7.4

Blitzen Trapper: Wild and Reckless

Blitzen Trapper: Wild and Reckless

Blitzen Trapper’s new album Wild & Reckless is a passable collection of weathered folk- and country-rock jams. That’s the Blitzen Trapper way. It was true of their last album, 2015’s All Across This Land. And it was true of the one before that, 2013’s VII. You can say the same thing about almost all of this capable Portland band’s full-lengths, going way back to its spectacular peak, 2007’s Wild Mountain Nation and 2008’s Furr.

In fact, songwriter Eric Earley and his mates are so consistent in sound, it’s hard to believe they once a spastic bunch of genre-hoppers and noise-makers. The earliest Blitzen Trapper releases, in the early 2000s, were restless and experimental, with fuzz-rock and tape warp and weird blues and lo-fi twang all coexisting in harmony. Back then, the band sounded like Wowee Zowee-era Pavement, if Pavement had gravitated more toward Neil Young than The Fall.

I miss that spirit in Blitzen Trapper.

It pops its head up here and there on Wild & Reckless. You can hear it in the song “No Man’s Land,” which begins with 90 seconds of sampled, sometimes backmasked spoken word about meteor impacts and electromagnetism as noise drones and swirls in the background. Eventually, the song blossoms into an airy, likeable chorus entangled in psychedelic guitars. It’d be the album’s strongest rocker if not for the title track, a hard-driving tune that sounds like The Who gone rootsy. It has a cool, symphonic middle section that stands as one of the album’s most inspired micro-moments.
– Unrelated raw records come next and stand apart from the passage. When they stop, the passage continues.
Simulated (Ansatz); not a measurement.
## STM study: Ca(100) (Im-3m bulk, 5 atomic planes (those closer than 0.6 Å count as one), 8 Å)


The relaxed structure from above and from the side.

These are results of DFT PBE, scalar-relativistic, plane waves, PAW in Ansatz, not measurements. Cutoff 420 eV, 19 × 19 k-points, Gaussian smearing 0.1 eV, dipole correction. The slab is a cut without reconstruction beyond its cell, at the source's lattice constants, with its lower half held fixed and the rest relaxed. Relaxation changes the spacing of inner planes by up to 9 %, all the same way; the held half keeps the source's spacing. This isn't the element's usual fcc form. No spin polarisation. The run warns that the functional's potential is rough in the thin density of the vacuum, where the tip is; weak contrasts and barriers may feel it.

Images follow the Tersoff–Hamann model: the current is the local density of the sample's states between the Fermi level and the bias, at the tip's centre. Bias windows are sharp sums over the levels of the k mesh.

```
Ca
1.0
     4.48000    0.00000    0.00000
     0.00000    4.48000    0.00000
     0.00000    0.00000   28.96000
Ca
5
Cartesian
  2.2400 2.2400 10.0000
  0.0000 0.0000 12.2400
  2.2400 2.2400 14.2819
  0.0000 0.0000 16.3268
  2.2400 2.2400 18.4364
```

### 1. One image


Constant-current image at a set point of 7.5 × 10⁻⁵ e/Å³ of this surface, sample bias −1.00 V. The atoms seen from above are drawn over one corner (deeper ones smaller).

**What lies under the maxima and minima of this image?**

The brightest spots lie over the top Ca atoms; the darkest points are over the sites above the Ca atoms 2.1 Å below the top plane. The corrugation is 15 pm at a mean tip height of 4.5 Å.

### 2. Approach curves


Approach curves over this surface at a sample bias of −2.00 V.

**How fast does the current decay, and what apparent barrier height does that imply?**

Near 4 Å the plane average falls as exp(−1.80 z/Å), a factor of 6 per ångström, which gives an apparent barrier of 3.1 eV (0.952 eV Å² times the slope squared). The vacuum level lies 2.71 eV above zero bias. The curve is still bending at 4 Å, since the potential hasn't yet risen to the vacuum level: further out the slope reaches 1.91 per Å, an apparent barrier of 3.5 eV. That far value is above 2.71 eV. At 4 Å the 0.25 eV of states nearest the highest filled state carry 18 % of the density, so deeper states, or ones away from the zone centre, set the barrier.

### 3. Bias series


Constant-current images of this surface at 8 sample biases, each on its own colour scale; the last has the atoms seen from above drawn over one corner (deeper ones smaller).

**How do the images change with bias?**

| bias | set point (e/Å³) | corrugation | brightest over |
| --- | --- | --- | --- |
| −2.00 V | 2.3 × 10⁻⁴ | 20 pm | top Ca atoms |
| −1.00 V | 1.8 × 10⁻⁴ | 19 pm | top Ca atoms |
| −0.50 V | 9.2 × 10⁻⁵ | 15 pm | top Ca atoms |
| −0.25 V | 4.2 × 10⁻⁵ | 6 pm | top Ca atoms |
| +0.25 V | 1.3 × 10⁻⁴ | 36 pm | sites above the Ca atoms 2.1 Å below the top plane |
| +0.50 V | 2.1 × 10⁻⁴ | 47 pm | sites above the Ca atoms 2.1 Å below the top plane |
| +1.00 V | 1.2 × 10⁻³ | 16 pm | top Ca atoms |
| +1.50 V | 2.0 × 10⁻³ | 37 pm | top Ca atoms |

The album’s other highlights are the ones that sound most like Earley and the band’s recent foray into theater. Earlier this year, they staged a rock opera about love, science fiction and the golden era of Portland, and they called it Wild & Reckless. On the album of the same name, “Forever Pt. 1” and “Forever Pt. 2” use lush piano and strings, Beach Boys harmonies, robot voices and space bleeps ‘n’ bloops to echo the feel of the theater piece. And closing track “Wind Don’t Always Blow” has its own breezy, celestial vibe that’s reinforced by gleaming keys, shimmering synths and cozy harmonica. The album ends on a strong note.

But too much of Wild & Reckless sounds like Blitzen Trapper treading water. “Rebel” opens the album with the band’s familiar loping pace and acoustic strum. “Joanna” is a sparsely arranged folk song that lifts its melody from an old Christian hymn called “Blessed Assurance.” And things really bog down in the middle, where songs like “Stolen Hearts” and “Love Live On” and “Baby Won’t You Turn Me On” seem to revisit some of Earley’s well-worn melodic ideas. These songs aren’t necessarily bad, they’re just hard to get excited about. If you’ve listened to much Blitzen Trapper, you’ve pretty much heard them before.

There’s a narrative that runs through Wild & Reckless about a young couple, drugs, running from the law, dystopian something or other … I don’t know, I couldn’t hang with the songs long enough to piece it all together. But kudos to Blitzen Trapper for trying to shake off the mid-career routine by experimenting with new storytelling techniques. Wild & Reckless takes a couple steps in the right direction. This band’s optimum path, however, is still several steps away.